Re: Early boot regression from f0551af0213 ("x86/topology: Ignore non-present APIC IDs in a present package")

From: Thomas Gleixner
Date: Thu Apr 25 2024 - 17:42:54 EST


Lyude!

On Thu, Apr 25 2024 at 11:56, Lyude Paul wrote:
> On Thu, 2024-04-25 at 04:11 +0200, Thomas Gleixner wrote:
>>
>> Can you please boot a kernel with the commit in question reverted and
>> add 'possible_cpus=8' to the kernel command line?
>>
>> In theory this should fail too.
>
> Yep - tried booting a kernel with f0551af0213 reverted and
> possible_cpus=8, it definitely looks like that crashes things as well
> in the same way.

Good. That means it's a problem which existed before but went unnoticed.

> Also - it scrolled off the screen before I had a chance to write it
> down, but I'm -fairly- sure I saw some sort of complaint about "16 [or
> some double digit number] processors exceeds max number of 8". Which
> is quite interesting, as this is definitely just a quad core ryzen
> processor with hyperthreading - so there should only be 8 threads.

Right, that's what we saw with the debug patch. The ACPI/MADT table
is clearly bonkers. The effect of it is that it pretends that the system
has 16 possible CPUs:

[ 0.089381] CPU topo: Allowing 8 present CPUs plus 8 hotplug CPUs

Which in turn changes the sizing of the per CPU data and affects some
other details which depend on the number of possible CPUs.

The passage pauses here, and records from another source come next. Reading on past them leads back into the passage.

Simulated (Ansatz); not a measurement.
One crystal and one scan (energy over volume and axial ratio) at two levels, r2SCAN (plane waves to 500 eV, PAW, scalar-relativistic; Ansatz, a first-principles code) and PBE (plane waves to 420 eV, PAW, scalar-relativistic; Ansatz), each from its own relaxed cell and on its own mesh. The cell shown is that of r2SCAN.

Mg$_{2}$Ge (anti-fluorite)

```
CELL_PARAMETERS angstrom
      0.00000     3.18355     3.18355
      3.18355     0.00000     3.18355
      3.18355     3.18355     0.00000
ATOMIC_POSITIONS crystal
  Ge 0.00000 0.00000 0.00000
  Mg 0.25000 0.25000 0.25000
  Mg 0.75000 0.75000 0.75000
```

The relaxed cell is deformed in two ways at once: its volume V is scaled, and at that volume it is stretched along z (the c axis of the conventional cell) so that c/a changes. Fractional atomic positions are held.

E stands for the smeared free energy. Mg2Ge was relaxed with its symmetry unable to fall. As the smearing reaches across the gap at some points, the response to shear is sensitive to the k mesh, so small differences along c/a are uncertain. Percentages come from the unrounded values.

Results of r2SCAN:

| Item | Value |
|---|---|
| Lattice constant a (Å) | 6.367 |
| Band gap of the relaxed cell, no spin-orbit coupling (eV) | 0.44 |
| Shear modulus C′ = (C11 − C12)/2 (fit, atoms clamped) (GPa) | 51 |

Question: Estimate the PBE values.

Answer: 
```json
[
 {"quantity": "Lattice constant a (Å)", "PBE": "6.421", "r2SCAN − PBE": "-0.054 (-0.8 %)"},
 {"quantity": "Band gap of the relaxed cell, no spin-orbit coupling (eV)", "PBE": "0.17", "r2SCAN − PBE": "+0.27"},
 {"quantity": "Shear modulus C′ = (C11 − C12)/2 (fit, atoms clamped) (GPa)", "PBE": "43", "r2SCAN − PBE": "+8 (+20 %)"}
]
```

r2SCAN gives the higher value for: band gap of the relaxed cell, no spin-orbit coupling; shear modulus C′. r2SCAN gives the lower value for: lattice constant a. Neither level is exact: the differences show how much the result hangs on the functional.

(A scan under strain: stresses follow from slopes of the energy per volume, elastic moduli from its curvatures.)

But that should not matter at all because the system scaling should be
sufficient with 8 CPUs, but it does not for some completely non-obvious
reasons.

Can you please try to increase possible_cpus=N on the command line one
by one and check when it actually starts to "work" again.

One other thing to try is to boot with 'possible_cpus=8' and
'intremap=off' and see whether that makes a difference.

I really have no idea where to look and not having the early boot
messages in case of the fail is not helpful as I can't add meaningful
debug to it.

I just checked: the motherboard has a serial port, so it would be
extremly helpful to hook up a serial cable to this thing and enable
serial console on the kernel command line. That way we might eventually
see information which is emitted before it fails to validate the timer
interrupt.

Thanks,

tglx